This topic has come up before many times and the fact is these people who are eating the pigs need to learn proper agriculture and 'green' environmental practices. In this day and age, every resource must be conserved and efficient practices are paramount in keeping the earth a viable place to live for future generations.
Eating guinea pigs is hardly the cure for hunger or a 'way out' of being poor + hungry. Livestock can perform many useful functions, in rural china people use water buffalo for hard labor, dogs for gaurding livestock, etc. If you have pigs as pets, you know how much one little pig eats and poops daily. Likewise pigs are hardly labor animals and cannot pull farm equipment, gaurd livestock, provide milk, or such. One is infinately better off growing vegetables and grain or rice for own self and family, eating them rather than feeding them to a pig long enough for the pig to become an adult, then eating the pig. If one is going to have animals, at least have animals that provide a useful purpose like milk or labor. Many cultures have existed this way since ancient times, look at the predominance of agriculture in ancient China, Japan, etc.

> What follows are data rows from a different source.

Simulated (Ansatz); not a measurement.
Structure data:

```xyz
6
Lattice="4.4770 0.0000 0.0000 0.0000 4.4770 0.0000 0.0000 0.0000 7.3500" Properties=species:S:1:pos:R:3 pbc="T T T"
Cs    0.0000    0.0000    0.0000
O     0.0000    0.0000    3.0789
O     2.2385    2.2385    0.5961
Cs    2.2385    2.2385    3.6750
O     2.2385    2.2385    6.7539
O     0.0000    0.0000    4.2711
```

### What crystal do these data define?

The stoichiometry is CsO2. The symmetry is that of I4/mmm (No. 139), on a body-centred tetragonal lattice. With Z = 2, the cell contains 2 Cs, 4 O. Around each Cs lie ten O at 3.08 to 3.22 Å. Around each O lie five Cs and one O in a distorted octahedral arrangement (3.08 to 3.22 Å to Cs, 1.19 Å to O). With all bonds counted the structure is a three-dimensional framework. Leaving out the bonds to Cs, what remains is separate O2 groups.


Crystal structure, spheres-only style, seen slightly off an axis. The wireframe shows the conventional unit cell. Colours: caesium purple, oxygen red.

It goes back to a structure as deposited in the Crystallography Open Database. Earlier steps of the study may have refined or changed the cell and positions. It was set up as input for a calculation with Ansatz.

All too often cultures use non-green or non-sustainable environmental practices, and it has lasting impact on the environment even today. For instance the ancient arabians with their nomanic practices and large herds of defoliating animals (primarily goats) led to the formation of the sahara and other middle eastern deserts, wastelands that still exist even to this day. A more recent example is the destruction of much of the west (buffalo, land, etc.) as america expanded into the west. With expanding populations, if the earth is to be habitable for future generations, we do not have the convinience of allowing non-environmentally conscious practices to go on simply b'cos they are part of this or that culture. It would be no different than if I said overconsuming, waste, and pollution is part of American culture, ever since the industrial revolution, and hence no one has the right to say we cannot waste, pollute, and degrade the environment to our heart's content.